Among the examples are the Operational Plan for the Manila Bay Coastal Strategy, adopted by the Manila Bay Project Coordination Committee (PCC) and the Philippine Department of Environment and Natural Resources, which set the stage for the development and implementation of the World Bank/GEF Manila Third Sewerage Project with a grant of $5 million and loans amounting to $67 million.

In PR China, the findings on the Total Load Study of Sewage Discharged into Bohai Sea served as the rationale for the Blue Sea Action Plan (2001–2010), which has a financial commitment of over $6 billion. The Plan entails the construction of three new sewage treatment plants in Shenyang, Liaoning Province, providing treatment capacity for one million tons/day of municipal sewage. In Fujian, the radical improvements brought about by the cleanup and rehabilitation of Xiamen's Yuan Dang Lagoon inspired the provincial government to invest RMB3 billion ($395 million) in water pollution control and ecological management, resulting in substantial reductions in total discharge of pollutants in the basin.

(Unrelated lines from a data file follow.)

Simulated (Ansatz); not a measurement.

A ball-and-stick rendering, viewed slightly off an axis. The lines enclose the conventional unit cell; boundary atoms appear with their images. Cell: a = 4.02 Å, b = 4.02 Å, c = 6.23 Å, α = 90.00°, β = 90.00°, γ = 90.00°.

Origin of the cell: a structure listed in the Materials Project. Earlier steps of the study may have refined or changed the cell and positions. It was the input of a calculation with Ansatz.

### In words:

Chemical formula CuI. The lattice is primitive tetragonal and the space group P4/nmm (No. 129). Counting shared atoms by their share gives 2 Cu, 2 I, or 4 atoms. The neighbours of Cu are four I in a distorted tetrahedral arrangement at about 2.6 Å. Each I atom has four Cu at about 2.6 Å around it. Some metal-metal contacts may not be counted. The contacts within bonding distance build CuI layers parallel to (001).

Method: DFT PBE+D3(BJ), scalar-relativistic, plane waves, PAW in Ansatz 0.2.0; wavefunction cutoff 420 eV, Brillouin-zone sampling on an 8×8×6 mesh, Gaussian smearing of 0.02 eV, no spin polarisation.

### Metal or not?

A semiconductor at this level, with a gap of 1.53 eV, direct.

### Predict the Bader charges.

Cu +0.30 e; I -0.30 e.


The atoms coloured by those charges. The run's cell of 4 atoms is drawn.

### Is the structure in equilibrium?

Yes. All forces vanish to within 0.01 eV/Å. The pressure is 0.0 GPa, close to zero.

Grassroots, or 'bottom-up' action from local communities are also important and can often help solve difficult problems with simple actions. A pilot implementation for community-based solid waste management project in Sihanoukville, Cambodia, provided an initial step to involve local communities in solid waste management. Supported through the ICM Project in the area, the municipal government, the Ministry of Environment and the Commune Council, worked with community members and the CINTRI Waste Company to reduce the volume of stockpiled domestic wastes. The project fostered improved local capacity to deal with solid wastes through training, awareness campaigns, and household involvement in cleanup and waste segregation. The project also fostered greater cohesion among neighboring families and established a strong alliance between the community and the private sector company, both of which resulted in a greater appreciation of each party on their respective roles in improving community sanitation and promoting waste management as an economic opportunity for the village. Learning from the experience of the pilot implementation, the project is now being scaled up to cover 1,155 families in the entire Sangkat (Commune). Part of the scaling up process includes beefing up the revolving fund component of the project to create a self-sustaining mechanism for the project in the long run.